To Move Forward With Iran, U.S. Should Ignore Ahmadinejad
Iran today recalls nothing so much as
Winston Churchill's description of Russia as a "riddle wrapped in a mystery inside an enigma."
The scenes of democratic defiance playing out in Tehran may yet result in a change more dramatic than any seen there since the 1979 revolution. No one can say with certainty how the regime's multiple centers of power will align at the end of the Islamic republic's most serious crisis of legitimacy.
In the short term, though, President Obama appears to face a poisoned set of choices: Either shun the regime, harden his position and be led down the path of conflict, or go ahead with his stated goal of dialogue with the Ahmadinejad government and provide implicit recognition to a violent usurper.
There is, however, a third option -- one that recognizes America's unique place in Iran's future and can advance our national security interests in a manner consistent with our values. Call it option "Ignore
The past week has sent two deeply contrasting messages to the United States. In the first, a Green Revolution of citizens yearning for greater freedoms and openness to the West seized on the possibilities of Mir Hossein Mousavi's reformist message, giving the lie to the crude caricature of an Iran bent on a genocidal campaign against the outside world. In the second, a familiar, thuggish representative of the regime's most reactionary elements combined a continuing appeal to Iran's lower classes with transparently dictatorial vote-rigging to ensure four more years of bellicose leadership.
Obama should base his response to Tehran on the first message emanating from Iran's people, and he should discount the second. Before the United States can pursue such a policy, however, it will have to get over its anxiety of influence when it comes to Iran. Concerns that any U.S. statement of support will rekindle resentment toward foreign interference presume that Iranians are unable to distinguish between an enemy and an ally of their democratic aspirations.
More importantly, such diffidence fails to recognize that the United States is indispensable to a peaceful resolution of the security challenge that Iran poses. Even as Washington worries about "meddling," the reality is that there is no one else Iranians want to talk to -- not the Iranian people for whom the outside world largely is synonymous with America; not the Iranian regime for which negotiations with other powers have been mere dress rehearsals for the meeting with the "Great Satan."
Option "Ignore Ahmadinejad" entails a two-pronged approach recognizing the Iranian people's manifest democratic aspirations as well as Iran's long-term strategic interests. It also, crucially, denies Mahmoud Ahmadinejad a starring role opposing the United States on the world stage in the years to come.
First, the administration should provide unequivocal recognition of Iran's popular movement for greater freedoms and openness, and condemn the government's crackdown. Whether an "Obama effect" has been at work in the streets of Tehran the past few days is not important; what matters is that after 30 years, the tired chant of "Death to America" has been replaced by "Death to the dictator." A change is echoing down the capital's boulevards that this U.S. president cannot fail to honor.

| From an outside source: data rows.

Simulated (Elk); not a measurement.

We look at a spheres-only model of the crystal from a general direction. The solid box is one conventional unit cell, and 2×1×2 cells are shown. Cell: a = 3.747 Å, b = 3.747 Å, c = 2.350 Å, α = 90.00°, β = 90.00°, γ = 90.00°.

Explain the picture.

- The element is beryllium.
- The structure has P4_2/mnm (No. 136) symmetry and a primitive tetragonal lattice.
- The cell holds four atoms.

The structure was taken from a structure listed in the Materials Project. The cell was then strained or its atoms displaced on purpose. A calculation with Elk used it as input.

Second, the administration should interpret Ayatollah Ali Khamenei's sanction of Ahmadinejad's "victory" as confirmation -- if any was needed -- that the supreme leader is the power that matters in Iran, and, as such, is the person with whom a strategic dialogue should be established. Taking Ahmadinejad's bait for another four years would be both counter-productive and unnecessary. Already, the Obama administration has explored ways to establish a line of communication with Khamenei. Through trusted intermediaries and imaginative diplomacy, opportunities for a direct dialogue with the supreme leader will present themselves. They must be seized.
The key elements of this negotiation are well known: persuading Iran not to weaponize its nuclear program and to urge its allies in Hamas and Hezbollah to pursue their aims through political and not military means. In return, Iran could look forward to acceptance of a legitimate role for itself in regional security and, over time, reintegration into the international community. It is as clear now as it was before last week's voting that such a strategic dialogue, however challenging, is better served by starting with areas of common interest -- such as Pakistan, Afghanistan and Iraq -- as opposed to the nuclear dispute. If Iran's true nuclear capabilities remain shrouded in mystery today, its people's intentions regarding a future of greater freedoms and peaceful engagement with the world have never been clearer.
Churchill added a seldom-quoted line to his observation about Russia after describing it as an enigma. He said: "Perhaps there is a key. That key is Russian national interest." The same observation may be applied to Iran, and to the United States for that matter. A U.S. policy that deliberately discounts the importance of Ahmadinejad in favor of strong support for the country's democratic forces at the popular level, and direct bilateral negotiations with the supreme leader at the strategic level, has the best chance of creating a diplomatic space in which both countries' core national interests can be addressed peacefully.
The writer, a special assistant to U.N. Secretary General Kofi Annan from 1997 to 2003, is a consulting senior fellow at the International Institute for Strategic Studies.